In a long-term marriage, one partner will bury the other. The more a person wants and loves a partner, the more painful it will be when he or she loses them. There are all too few people developed enough to stand by themselves, hold their own hand through the loss of a partner, and accept Life on its own terms. That’s why desire problems are so common. This situation also spells out its solution. It’s not negotiation. It’s not compromise. It’s not a sexual technique. It’s growing up to the point that you’re willing to tolerate the loss of a beloved irreplaceable partner.

There’s only one way to avoid that inevitable loss, and many people follow that strategy: Don’t love your partner too well, so that by the time they die, they won’t mean that much to you anymore.

Like many aspects of life, the choice is not whether or not you’re willing to be anxious. The choice is which anxiety you’re going to, and you’re going to have one of them, whether you like it or not. You can lose your partner a little everyday or all at once.

Nobody ever gets to have a better partner than they’re willing to give up.
Willingly loving someone, knowingly setting yourself up for loss- that’s hard for people. It goes beyond resolving sex problems or personal insecurities. It’s an issue of integrity.

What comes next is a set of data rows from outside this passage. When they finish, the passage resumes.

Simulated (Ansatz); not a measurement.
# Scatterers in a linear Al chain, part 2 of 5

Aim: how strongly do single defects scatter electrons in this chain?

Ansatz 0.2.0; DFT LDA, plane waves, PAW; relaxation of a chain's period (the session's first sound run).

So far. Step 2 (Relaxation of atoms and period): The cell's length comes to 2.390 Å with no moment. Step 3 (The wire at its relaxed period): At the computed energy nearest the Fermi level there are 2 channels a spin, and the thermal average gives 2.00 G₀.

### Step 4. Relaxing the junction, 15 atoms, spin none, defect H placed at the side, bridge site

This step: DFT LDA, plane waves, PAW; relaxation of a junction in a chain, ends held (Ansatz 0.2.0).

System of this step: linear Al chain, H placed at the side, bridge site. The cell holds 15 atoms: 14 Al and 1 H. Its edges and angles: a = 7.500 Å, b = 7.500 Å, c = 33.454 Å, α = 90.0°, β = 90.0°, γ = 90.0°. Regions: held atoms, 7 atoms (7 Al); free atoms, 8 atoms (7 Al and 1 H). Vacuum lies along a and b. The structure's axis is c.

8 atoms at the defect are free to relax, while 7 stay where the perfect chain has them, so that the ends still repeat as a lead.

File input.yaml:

Marriage is a people growing machine.
It pulls and it pushes you. It stretches you to the point where you can embrace the processes of Life and love on their own terms. Like intense intimacy and eroticism, real love is not for kids. It’s not for “wounded children” who can’t soothe themselves. It’s for adults only. We may not like the process, but it makes us capable of profound adult desire. It’s not a quick process and it’s not as simple as improving sex. We need to have more respect for those brave souls willing to risk a successful marriage.